Hi I am trying to make some organic rhythmically evolving trance gates in thor
I am patching like this in thor’s matrix:
AudioIn 1 to Cv out1
then on the back I plug Cv out1 into Cv in1
and use that to drive the frequency or drive to create a gated effect
however the sound isn’t smooth it is buzzy and granular
Is there a plugin that will smooth that out or a better way to wire it?
Cheers
Pete
rhysonic.com
thor: smoothing audio to cv gate roughness?
You are trying to modulate a audio signal based on the frequency of an audio signal, which is reduced to CV resolution. Ofc this sounds like crap in most cases. If you want to modulate, than use audio rate modulation if possible, that means modulate the Aduio signal directly with the filter or just use LFOs, which sound smoother.
But AFAIU you do not want to use audio modulation, you want a rhythmic gating effect. You need a signal, that is slow like 1/32 step which triggers something, which makes the audio quiet, like volume or closing a filter.
You can use Thor's sequencer to trigger the Filter Frequency or Volume. Exactly for things like this Thor's sequencer has additional CV signals. Use the Seqeuncer CV signal as a Source in the Modulation Matrix, adjust the Amount, set the Target e.g. Filter Frequency, and tha run the Sequencer. Note, that you need to provide values for CV Steps in the Sequencer.
But AFAIU you do not want to use audio modulation, you want a rhythmic gating effect. You need a signal, that is slow like 1/32 step which triggers something, which makes the audio quiet, like volume or closing a filter.
You can use Thor's sequencer to trigger the Filter Frequency or Volume. Exactly for things like this Thor's sequencer has additional CV signals. Use the Seqeuncer CV signal as a Source in the Modulation Matrix, adjust the Amount, set the Target e.g. Filter Frequency, and tha run the Sequencer. Note, that you need to provide values for CV Steps in the Sequencer.
Reason12, Win10
Hi Loque thanks for your response. As far as using the thor sequencer cv to control the filter frequency etc... I have been doing that quite a bit already. What I am imagining doing is taking a rather complex tabla performance, for example, and somehow trying to use that very complex syncopated poly rhythm as a gate for a pad sound somehow. Since an audio waveform has a visual representation where you can see peaks and troughs, I would imaging there is a way at least in theory to covert the waveform to a simplified bezier representation and then possible further modify it to be a square wave at each peak that it finds.

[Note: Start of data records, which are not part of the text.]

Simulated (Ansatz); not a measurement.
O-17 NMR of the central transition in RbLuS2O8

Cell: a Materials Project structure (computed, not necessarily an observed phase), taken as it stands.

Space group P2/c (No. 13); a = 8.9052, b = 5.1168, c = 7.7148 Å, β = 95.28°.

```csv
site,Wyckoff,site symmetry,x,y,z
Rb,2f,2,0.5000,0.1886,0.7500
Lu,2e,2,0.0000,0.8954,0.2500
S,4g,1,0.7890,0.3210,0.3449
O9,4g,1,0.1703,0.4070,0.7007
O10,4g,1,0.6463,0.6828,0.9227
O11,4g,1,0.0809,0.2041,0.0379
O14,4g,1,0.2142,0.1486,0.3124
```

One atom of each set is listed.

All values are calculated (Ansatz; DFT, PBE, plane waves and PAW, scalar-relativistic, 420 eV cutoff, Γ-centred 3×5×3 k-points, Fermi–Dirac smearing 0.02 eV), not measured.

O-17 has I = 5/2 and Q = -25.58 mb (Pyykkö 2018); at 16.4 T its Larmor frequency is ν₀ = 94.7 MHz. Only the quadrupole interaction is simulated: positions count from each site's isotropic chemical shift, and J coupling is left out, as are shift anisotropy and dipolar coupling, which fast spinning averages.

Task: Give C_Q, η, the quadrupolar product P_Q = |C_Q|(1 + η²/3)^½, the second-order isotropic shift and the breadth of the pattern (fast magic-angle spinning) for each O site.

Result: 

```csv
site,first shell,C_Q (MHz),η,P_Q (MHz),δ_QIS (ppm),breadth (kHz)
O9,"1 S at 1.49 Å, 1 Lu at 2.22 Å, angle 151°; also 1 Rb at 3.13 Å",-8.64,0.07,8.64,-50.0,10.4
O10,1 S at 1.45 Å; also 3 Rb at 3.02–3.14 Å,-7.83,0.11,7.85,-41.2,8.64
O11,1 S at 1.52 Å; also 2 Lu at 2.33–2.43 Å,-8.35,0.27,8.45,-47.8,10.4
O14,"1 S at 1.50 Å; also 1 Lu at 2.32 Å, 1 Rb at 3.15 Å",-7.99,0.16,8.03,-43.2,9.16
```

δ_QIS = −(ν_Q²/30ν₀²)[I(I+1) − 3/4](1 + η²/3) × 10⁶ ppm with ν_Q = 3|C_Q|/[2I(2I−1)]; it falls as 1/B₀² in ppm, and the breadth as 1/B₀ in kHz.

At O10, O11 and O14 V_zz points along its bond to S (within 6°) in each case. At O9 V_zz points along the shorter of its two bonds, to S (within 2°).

The closest example of what I am talking about is a function in a program called After Effects that can convert a waveform into a simplified vector representation. Like in the image in this link
https://macprovid.vo.llnwd.net/o43/hub/ ... tep-2b.png
I would also be happy to just use some rack extension (if one exists, that can convert audio into smoother cv data)
Cheers
Pete
The closest example of what I am talking about is a function in a program called After Effects that can convert a waveform into a simplified vector representation. Like in the image in this link
https://macprovid.vo.llnwd.net/o43/hub/ ... tep-2b.png
I would also be happy to just use some rack extension (if one exists, that can convert audio into smoother cv data)
Cheers
Pete
Ohhhhkayyy...That is something different again. You want to map the volume curve of a sample to another instrument.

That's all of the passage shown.